February 8, 2018
By Ang Yi An
HONG KONG, CHINA – The 16th Hong Kong – Asia Film Financing Forum (HAF) announced its lineup of 25 film projects to be presented from 19 to 21 March 2018 at the Hong Kong Convention and Exhibition Centre. The projects were selected out of more than 360 submissions from 41 countries and regions, including Australia, China, Germany, Hong Kong, India, Kazakhstan, Japan, the Philippines, Singapore, South Korea, Taiwan, Thailand, the United States of America and Vietnam.
HAF is one of the most prominent film-financing platforms in Asia and provides a forum to connect filmmakers and their new projects with internationally established film financiers, producers, bankers, distributors, buyers and funders for potential co-production ventures. The successful shortlisted projects come from a richly diverse field of filmmakers — young and established alike — seeking partners and funding. This year’s selections also include projects from three countries that will be represented for the first time at HAF: Cambodia, Mongolia and Russia.
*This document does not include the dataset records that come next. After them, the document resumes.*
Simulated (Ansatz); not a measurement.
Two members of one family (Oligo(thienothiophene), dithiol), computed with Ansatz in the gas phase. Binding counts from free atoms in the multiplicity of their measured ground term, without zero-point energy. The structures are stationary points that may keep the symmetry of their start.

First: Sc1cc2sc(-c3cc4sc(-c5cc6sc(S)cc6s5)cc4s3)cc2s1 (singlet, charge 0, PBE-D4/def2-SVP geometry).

Five Hong Kong projects to be presented
Five projects from Hong Kong are among this year’s short list: Deadline, a suspense-drama about a group of seven secondary-school students facing exam pressures and issuing a suicide pact, from director Kiwi Chow. Chow’s first feature film, A Complicated Story (2013), which was presented by the powerhouse team of producers Johnnie To and Bill Kong, was selected for the 37th Hong Kong International Film Festival. Chow also directed the “Self-immolator” segment of Ten Years (2015), which won Best Film at the 35th Hong Kong Film Awards.
Director Chan Ying-wai ‘s coming-of-age drama I Promised follows a teenage boy as he experiences desires and responsibilities, sweetness and cruelty in the aftermath of a tragic event; Yuen Han-yan ‘s documentary Love in the Valley of Daughters explores the love story and cultural differences between a city woman and a man from a matriarchal society in China’s Yunnan Province; film-industry veteran O Sing-pui’s romantic comedy-drama Sex is Guilt looks at death and sex, and asks which of the two is the greatest fear? The comedy While You Were Working from director Leung Ming-kai looks at a retired Hong Kong singer and her American neighbor who help a Filipino worker prepare for a singing competition.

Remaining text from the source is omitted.